On the evening of Wednesday 29 June 2011, the European Commission presented its proposal for the next Multi-Financial Framework (2014 – 2015). This proposal will serve as a basis for the negotiations that are going to take place in the months to come in view of the adoption of the final Multi-Financial Framework.
Within this document, the GMES programme is dealt with in section 5.8.2 “Large scale projects”. In this section, the Commission proposes to foresee the funding of the GMES programme outside the multiannual financial framework after 2014.
This is also reflected in the summary table provided on page 6 of the Commission’s proposal, where GMES appears outside the multiannual financial framework, with a total budget of 5841 Million Euros over the entire period (which represents 834 Million Euros per year).
The entire proposal can be downloaded from the Europa website at the following address EC-EUROPA
The European Commission on June 29 fired the opening shots in what will be a protracted battle over the European Union’s budget for 2014-20, proposing an increase of 5.04% compared to 2007-13.

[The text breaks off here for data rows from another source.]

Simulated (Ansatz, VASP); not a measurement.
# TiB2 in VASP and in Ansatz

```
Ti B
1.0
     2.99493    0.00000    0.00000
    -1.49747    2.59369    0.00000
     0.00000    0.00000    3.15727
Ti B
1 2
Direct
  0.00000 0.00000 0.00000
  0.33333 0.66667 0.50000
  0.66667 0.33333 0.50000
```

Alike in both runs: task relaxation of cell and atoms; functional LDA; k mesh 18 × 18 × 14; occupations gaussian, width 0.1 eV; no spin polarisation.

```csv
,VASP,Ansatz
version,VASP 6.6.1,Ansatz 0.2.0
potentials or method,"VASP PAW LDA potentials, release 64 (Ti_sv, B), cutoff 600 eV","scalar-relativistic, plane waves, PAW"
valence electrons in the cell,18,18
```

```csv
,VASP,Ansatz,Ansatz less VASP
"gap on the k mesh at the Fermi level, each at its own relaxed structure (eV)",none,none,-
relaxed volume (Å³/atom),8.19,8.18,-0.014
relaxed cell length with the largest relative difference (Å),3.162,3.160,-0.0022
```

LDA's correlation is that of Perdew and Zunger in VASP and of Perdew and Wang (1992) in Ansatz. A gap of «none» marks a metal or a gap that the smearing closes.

Commission President José Manuel Barroso presented the proposal for the Multiannual Financing Framework (MFF) to the European Parliament’s political leadership last night, after securing agreement among the European commissioners in the afternoon.
The proposal appears to cut the size of the budget, measured as a proportion of the EU’s wealth, reducing it from 1.11% of gross national income (GNI) in 2007-13 to 1.05% in 2014-20.
But the Commission is also proposing to move some big-ticket spending items outside the MFF, to be funded separately. If those items were included in the count, it would constitute an increase of 11% on the 2007-13 spending, and the budget as a proportion of GNI would remain at 1.11%.
Barroso said: “We are proposing an ambitious and at the same time responsible budget.” He said it was both realistic and innovative. People should “look beyond the headline figures to see how we will deliver growth and jobs”, he said.
The headline figures are that appropriations for commitments would increase to €1,025 billion from €975.77bn in 2007-13 (up 5.04%), and appropriations for payments would increase to €971.5bn from €925bn in 2007-13.
The proposal does not meet demands made by France, Germany, the Netherlands, Finland and the UK in December that any increase in spending should be limited to the rate of inflation. Hungary and Poland have been prominent among the central European states demanding a more generous EU budget.
The European Parliament, whose consent is needed for any budget settlement, had called for a 5% increase from the current funding period.
The Commission is proposing shifts in spending between some policy areas, with €50bn devoted to energy, transport and information-technology infrastructure.
The proportion of the budget devoted to the Common Agricultural Policy and fisheries support would be reduced from 41% to 37%, while that for cohesion policy – regional aid and other structural funds – would increase slightly, from 36% to 37%. The budget for external policies will be increased from €56bn to €70bn.
The Commission is proposing to move outside the EU budget €2.7bn of funding for ITER, a nuclear fusion reactor project, and €5.8bn for the Global Monitoring for Environment and Security (GMES), an EU-European Space Agency project to use satellites to gather scientific data about the earth. The emergency aid reserve, (€2.45bn), the European globalisation fund (€3bn), the solidarity fund (€7bn), a flexibility instrument of €3.5bn and a €3.5bn reserve for crises in the agricultural sector are also placed outside the MFF.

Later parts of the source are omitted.